Cris Evatt’s book shows that there is a "consensus" that Free Will is a myth and an illusion. Human decision-making is a brain process. When we choose between a papaya and a banana, patterns of neural activity representing these two possibilities appear in the frontal lobes. Copies of each pattern grow and spread at different rates, depending on our experiences and sensory impressions. Eventually, the number of copies of one pattern passes a threshold and we pick the papaya or the banana. Decision-making is a competition in which there are winners and losers.

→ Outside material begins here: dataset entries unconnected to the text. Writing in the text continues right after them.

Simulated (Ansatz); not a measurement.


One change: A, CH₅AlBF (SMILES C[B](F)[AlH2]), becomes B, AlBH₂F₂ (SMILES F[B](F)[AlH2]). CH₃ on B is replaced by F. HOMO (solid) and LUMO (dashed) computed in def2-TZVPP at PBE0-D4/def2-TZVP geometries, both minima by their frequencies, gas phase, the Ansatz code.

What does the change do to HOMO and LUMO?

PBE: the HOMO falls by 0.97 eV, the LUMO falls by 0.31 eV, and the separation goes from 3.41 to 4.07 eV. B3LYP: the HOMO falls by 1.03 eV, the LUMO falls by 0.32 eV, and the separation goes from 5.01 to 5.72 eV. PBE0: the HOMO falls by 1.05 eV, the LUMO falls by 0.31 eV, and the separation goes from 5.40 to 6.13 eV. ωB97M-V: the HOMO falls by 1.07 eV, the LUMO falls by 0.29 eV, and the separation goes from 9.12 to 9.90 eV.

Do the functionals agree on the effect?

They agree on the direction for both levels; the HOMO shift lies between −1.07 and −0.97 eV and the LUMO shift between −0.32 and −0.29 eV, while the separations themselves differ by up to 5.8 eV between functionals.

The Myth of Free Will brings together an astonishing collection of essays and quotes by some of the world's most brilliant minds. Included are such respected names as Steven Pinker, Sam Harris, Richard Dawkins, Daniel C. Dennett, V. S. Ramachandran, Lee M. Silver, Susan Blackmore, Michael Shermer, Daniel M. Wegner, Buddha, Baruch Spinoza, Bertrand Russell, William B. Provine, Antonio Damasio, Michael Gazzaniga, Thomas W. Clark, Paul Bloom, Kurt Vonnegut, Woody Allen, Mark Twain, Albert Einstein, and many more.
The Myth of Free Will keeps a complicated subject fairly simple, plus there are photos and illustrations. This 10-dollar, 100-page book gives Brights a way to introduce their friends to a more naturalistic worldview—it makes a great gift!
About the Author
Cris Evatt is the author of 10 books. A native Californian, she attended UCLA and graduated from Northwestern University. “Writing is how I organize my thoughts,” she says. “I often find myself in a state of rapture about a new field of inquiry. I love playing with ideas, looking at something from as many sides as possible. I don't regard that as work, though it does require rivers of energy, but rather as a form of mental mischief.” Her interests include yoga, vegan cooking, trips to Europe, hiking on mountain trails, and a daily dose of café-sitting.